1. How did you get involved in this project? What made you do it?

Harsh Mander initiated the project that led to On Their Watch. Harsh had been involved in the movement for the right to information.  He had also been deeply involved in a grassroots movement for justice in Gujarat after 2002, called Nyayagraha. Nyayagraha activists were using the Right to Information Act in their work, and Harsh was keen to use this law on a larger scale in relation to communal violence.

I had been using the RTI Act in my own work as a human rights lawyer. Seeking official information about preventing torture had led to some interesting discoveries, and I felt that the RTI Act could be used much more in documenting grave abuses of human rights and responding to them. So I was drawn to a project that would use the right to information for learning more about some of the most serious episodes of violence that India has seen.

The International Development Research Centre, and Navsharan Singh in particular, supported the research. A small team of people got involved in the project. Some, like Prita Jha, Suroor Mander and Anubha Rastogi, had experience in law and human rights. Rekha Koli had worked on using the RTI Act on a range of issues, and coordinated the rather sprawling right to information endeavor we launched. We sought official records on mass violence in Nellie in 1983, Delhi in 1984, Bhagalpur in 1989 and Gujarat in 2002.

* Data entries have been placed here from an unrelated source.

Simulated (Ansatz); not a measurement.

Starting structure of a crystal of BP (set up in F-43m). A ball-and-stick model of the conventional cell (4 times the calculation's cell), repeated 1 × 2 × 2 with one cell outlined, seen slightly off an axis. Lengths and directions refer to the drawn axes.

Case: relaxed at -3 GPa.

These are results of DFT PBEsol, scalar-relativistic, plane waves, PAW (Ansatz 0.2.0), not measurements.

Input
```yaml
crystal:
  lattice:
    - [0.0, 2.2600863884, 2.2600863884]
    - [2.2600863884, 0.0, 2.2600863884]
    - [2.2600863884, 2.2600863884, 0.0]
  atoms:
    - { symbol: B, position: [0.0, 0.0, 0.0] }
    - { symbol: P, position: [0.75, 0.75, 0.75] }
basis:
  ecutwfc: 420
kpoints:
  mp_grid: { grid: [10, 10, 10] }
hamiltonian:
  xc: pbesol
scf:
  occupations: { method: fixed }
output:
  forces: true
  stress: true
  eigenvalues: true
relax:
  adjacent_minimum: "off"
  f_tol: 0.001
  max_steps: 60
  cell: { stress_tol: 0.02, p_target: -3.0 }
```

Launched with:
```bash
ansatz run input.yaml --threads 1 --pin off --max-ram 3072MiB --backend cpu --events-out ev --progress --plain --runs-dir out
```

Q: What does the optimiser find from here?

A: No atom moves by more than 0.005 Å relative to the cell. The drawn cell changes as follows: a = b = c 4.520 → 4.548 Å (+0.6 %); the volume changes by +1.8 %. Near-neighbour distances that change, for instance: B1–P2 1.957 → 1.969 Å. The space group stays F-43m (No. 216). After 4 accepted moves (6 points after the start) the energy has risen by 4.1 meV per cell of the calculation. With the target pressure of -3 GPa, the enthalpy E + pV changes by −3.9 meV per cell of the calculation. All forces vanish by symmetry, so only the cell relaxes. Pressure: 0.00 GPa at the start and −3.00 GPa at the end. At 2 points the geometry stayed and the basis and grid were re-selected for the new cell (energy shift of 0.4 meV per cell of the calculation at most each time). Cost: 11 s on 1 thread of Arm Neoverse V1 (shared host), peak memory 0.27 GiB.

2. The book is being seen as an example of what a dogged pursuit of RTI and the intelligent analysis of the information can achieve. However, we know there have been attempts to restrict the scope and dilute the content of RTI, even undermine it altogether. A decade’s experience shows mixed results. How does one work for a regime of transparency amidst increasing corporatist control of state policies and key institutions?

The RTI Act had been in force for about four and a half years when we began using it. We found that public authorities varied greatly in their comfort with this new law. The army seemed inexperienced, and frankly hostile, when responding (or not) to applications. The Ministry of Home Affairs seemed to routinely deflect applications by transferring them to several different departments. The police, on the whole, were reasonably responsive – the RTI Act was something they clearly dealt with routinely. However, we found that most police stations lacked capacity and misunderstood the Act – they viewed provisions that were clearly permissive as restricting information.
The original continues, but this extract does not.